Whenever wanting to acquire new enterprise software for your company, there are several factors to consider. While reliability of the system and cost are very important, most companies are now opting for open source software instead of proprietary software due to the flexibility open source gives them in addition to significant cost savings. In light of this, frameworks exist to assist IT staff in selecting the best open source software.1 Following are some important tips to identify the best open source solution for your company:
There is no such thing as completely bug-free software. That is why any software, whether open source or proprietary, needs regular updates. If the software has an active online community of users and developers, they will find and fix bugs from time to time. Even if no new versions are available immediately from an active community, there may be some patches. Of course, if you have the technical expertise needed, you can always fix the bugs yourself since you have access to the source code. A word of advice on fixing bugs on your own: make sure that whomever fixes a new bug contributes the bug fix to the next release. The strength of the community relies on the participation and contributions of its members. Without community involvement, patching the source code on your own may create an unmaintained, forked version and prevents others from benefiting from your bug fixes.
Ease of Use and Cost of Support
Consider how easy it is to use the software before settling on it. If your company does not have the skilled personnel required to maintain the software, find out how much it will cost to train staff, or how much it will cost to either outsource or hire new staff. Then, compare these estimates with estimates of other open source solutions, and see which one is most affordable.
Be wary of using open source software that does not have a good online community. If you choose to self-support an open source environment, you will most likely need to work with the community. At some point in your usage of open source, you might get stuck during the deployment of the system and need assistance, or you may simply want to ask a general question about the product and the community. To determine how reliable the community is, post a new query in the forum and check how soon your question is addressed, and whether the answer(s) given are useful.
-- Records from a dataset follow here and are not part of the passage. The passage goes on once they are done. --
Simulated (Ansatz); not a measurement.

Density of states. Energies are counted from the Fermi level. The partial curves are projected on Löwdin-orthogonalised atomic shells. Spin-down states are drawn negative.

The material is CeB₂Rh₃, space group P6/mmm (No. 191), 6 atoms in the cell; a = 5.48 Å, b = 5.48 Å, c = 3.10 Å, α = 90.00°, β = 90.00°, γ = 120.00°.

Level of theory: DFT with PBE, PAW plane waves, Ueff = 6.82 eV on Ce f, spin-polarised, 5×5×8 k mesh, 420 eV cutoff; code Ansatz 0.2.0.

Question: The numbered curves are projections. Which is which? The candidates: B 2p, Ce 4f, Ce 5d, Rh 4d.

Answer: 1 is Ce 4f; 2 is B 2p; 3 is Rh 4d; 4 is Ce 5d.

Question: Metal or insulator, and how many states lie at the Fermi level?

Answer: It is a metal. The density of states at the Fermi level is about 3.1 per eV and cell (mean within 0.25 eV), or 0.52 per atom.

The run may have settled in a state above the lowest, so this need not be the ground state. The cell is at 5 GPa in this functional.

That being said, there are many open source projects maintained by one or a few developers. These smaller projects may provide useful functionality, but finding technical support may difficult. Depending on how important the functionaity is, you may determine whether or not the lack of support is a risk.
The fact that open source applications allow for anyone to contribute in the development does not mean there is no order. Good open source software should have a clear flow of the development process. It should clearly outline the procedure followed in making contributions to the community, how contributions are evaluated, and how contributions are either discarded or accepted. Clear rules of engagement in the development process help you know the software is, and will continue to be, reliable.
As an example, the Apache Software Foundation defines clear and organized procedural rules for all of their committers and contributors, new and veteran alike.2
It is a good idea to select software that works seamlessly with other software. The software should be designed on the common standards instead of reinventing the wheel for no good reason. This will not only save money, but time as well.
All in all, many factors need to be considered to make a sound decision in choosing the most appropriate open source software that your company can rely on, not just for the short term, but also for long term. This is as true for open source decisions as it is for any decision impacting your company's success.